“And over all these virtues put on love, which binds them all together in perfect unity.”

Colossians 3:14: 


Call the parish

(6 months before the wedding) Call as soon as you get engaged! It is important to meet with your priest or deacon even before setting a date. A member of the parish staff will schedule a meeting with you to discuss your wedding preparations as soon as possible.

FOCCUS Inventory

(7-8 months before the wedding) The FOCCUS Inventory provides you with a personalized profile of your relationship. Your parish will set up your inventory session and, upon completion, the follow-up sessions needed to review your results. These sessions aim to facilitate communication between you and your future spouse. *Note: Some parishes use inventories other than FOCCUS

Planning a Wedding

Before the wedding, the priest will provide a booklet to help you plan your wedding ceremony.  

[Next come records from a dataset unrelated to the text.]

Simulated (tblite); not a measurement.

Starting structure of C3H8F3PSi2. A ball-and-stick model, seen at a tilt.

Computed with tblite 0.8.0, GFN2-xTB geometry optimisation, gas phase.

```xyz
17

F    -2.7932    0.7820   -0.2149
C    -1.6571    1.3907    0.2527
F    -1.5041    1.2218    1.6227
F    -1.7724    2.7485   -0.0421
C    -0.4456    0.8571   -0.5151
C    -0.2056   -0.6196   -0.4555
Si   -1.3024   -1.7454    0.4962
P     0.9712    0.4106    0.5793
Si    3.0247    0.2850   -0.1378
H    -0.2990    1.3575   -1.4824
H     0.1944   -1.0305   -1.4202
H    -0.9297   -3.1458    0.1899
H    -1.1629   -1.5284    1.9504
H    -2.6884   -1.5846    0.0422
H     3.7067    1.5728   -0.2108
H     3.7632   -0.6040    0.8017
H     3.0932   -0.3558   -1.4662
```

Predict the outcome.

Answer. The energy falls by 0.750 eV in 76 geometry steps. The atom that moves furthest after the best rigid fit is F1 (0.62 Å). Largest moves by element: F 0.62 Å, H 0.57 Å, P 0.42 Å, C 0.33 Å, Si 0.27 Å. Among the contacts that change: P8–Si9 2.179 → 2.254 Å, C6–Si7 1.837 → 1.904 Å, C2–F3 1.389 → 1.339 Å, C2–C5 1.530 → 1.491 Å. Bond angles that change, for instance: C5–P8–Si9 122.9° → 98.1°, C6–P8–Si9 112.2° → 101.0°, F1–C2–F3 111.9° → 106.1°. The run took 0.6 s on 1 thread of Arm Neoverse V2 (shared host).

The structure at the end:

One or two days before the ceremony, there is a practice to which they are invited: the bride and groom and their companions and also ministers (readers) who will participate in the ceremony, it is a way to make the celebration a sacred moment.

If you did not participate at a Catholic parish in Marriage Preparation at the time of your wedding then you can participate in a regularization process.  Wedding vows and blessings can be conducted in the church to make your wedding official in the church.  Contact our Marriage Preparation Coordinator for more information.

An annulment is the process by which a Priest or advocate assists and ministers to divorced members within our parish community. An annulment is a statement proclaiming that a marriage was not valid in the eyes of the Catholic Church. The annulment process involves prayer, sharing, gathering information, and healing. Annulment advocates educate and encourage the person as they guide and assist them through the annulment process. If you are interested in finding out more about the Annulment process please contact the pastor to answer your questions.

We will include on this page all the guidelines to plan your wedding, in the meantime you can contact the parish priest directly.

Marriages in which the partners do not share the same religious beliefs and affiliations are considered “mixed” marriages, or ecumenical marriages. If the couple is a Catholic and a non-Christian, the marriage is considered interfaith. Mixed marriages also include marriages in which the non-Catholic party has no religious persuasion. We know that ecumenical families are not identical; their lifestyles and faith choices are varied. The Catholic Church does try to support these couples to help them prepare to meet faith challenges with a spirit of holiness. Mixed religion couples can live out Christ’s call to be one and often experience a level of ecumenism more acutely.

For couples who are preparing for marriage, good-quality marriage preparation is essential in helping couples work through the questions and challenges that will arise after they marry, specifically those in regard to raising children.

Baptized Catholics are required to marry according to “canonical form,” that is, in Catholic ceremonies. Normally, a mixed marriage is celebrated by a priest outside of Mass because both spouses so not share full communion with the Church. At times, serious reasons may present obstacles to observing the “canonical form” of marriage. In these cases, the Catholic spouse should seek a Dispensation From Form (permission to marry in a non-Catholic ceremony). The Church cannot recognize a non-Catholic ceremony, involving a Catholic party, without a dispensation. Subsequently, marrying according to canonical form (convalidation) remains possible for Catholics in this situation, even many years after a non-Catholic wedding. See your parish priest or deacon for more information.

Marriage is a vocation

"Marriage is a vocation, an answer to a call from the Lord; that is, the decision to get married and create a family is the fruit of discernment. Allowing yourself to be carried along by God's dream for us—love—requires the support and accompaniment of the community."